I am reading a lecture note about Radon Riesz theorem, the resources is here: https://faculty.etsu.edu/gardnerr/5210/notes/Radon-Riesz.pdf
At page 4, fourth line from the bottom, it says convergence in measure. But if this result is implied by weak convergence of $f_n$. I can’t proof it.
I have tried some methods, but this lead to a question about the definition of weak convergence. In the definition, which of the following one is exactly the real definition of weak convergence?
- for every $T\in X^*$, for all $\varepsilon>0$ May related to $T$, there is an $N$, such that for all $n>N$, $d(Tf_n, Tf)<\varepsilon$.

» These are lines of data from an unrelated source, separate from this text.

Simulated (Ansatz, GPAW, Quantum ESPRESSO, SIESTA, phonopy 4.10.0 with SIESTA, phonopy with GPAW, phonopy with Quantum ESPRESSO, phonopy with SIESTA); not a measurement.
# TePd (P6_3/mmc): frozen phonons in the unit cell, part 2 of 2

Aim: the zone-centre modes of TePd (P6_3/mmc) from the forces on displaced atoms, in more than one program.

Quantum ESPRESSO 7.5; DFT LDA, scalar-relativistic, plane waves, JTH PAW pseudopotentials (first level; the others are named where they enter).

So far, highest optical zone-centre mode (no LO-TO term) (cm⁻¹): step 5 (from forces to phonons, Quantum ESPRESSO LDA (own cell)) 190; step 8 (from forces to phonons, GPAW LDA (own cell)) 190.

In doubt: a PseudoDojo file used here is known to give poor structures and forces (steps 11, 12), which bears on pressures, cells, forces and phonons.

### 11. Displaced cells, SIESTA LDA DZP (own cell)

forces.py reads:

- for all $\varepsilon>0$, there is an $N$, such that for all $n>N$ and all $T$, $d(Tf_n, Tf)<\varepsilon$.
I checked some book but they generally says like
$$Tf_n\to Tf,\qquad \text{for all } T\in X^*$$
This makes curious for me.
Finally I almost forgot, if the definition is the second one I have proved: weak convergence implies convergence in measure, but if the definition is the first one, the prove failed, I also need a prove or a counterexample that weak convergence can’t imply convergence in measure, I also want to know how the lecture note get the result about convergence in measure if there is really an counterexample. THX.
Best Answer
The second one is false. To see this, if $T$ is a (fixed) continuous linear functional, then any constant multiplied by $T$ is also a continuous linear functional. Then the second statement is essentially asking for $$|cT(f_n) - cT(f)| = c|T(f_n) - T(f)| \leq \epsilon$$ for any constant $c$.
The first one is (almost) correct, the $\epsilon$ is still arbitrary, just now $N$ is allowed to depend on $T$.
In general, weak convergence does not imply convergence in measure, take $f_n(x) = \chi_{[n, n+1)}(x)$ which weakly converges to zero in $L^p(\mathbb{R})$ for $1<p<\infty$, but fails to converge in measure .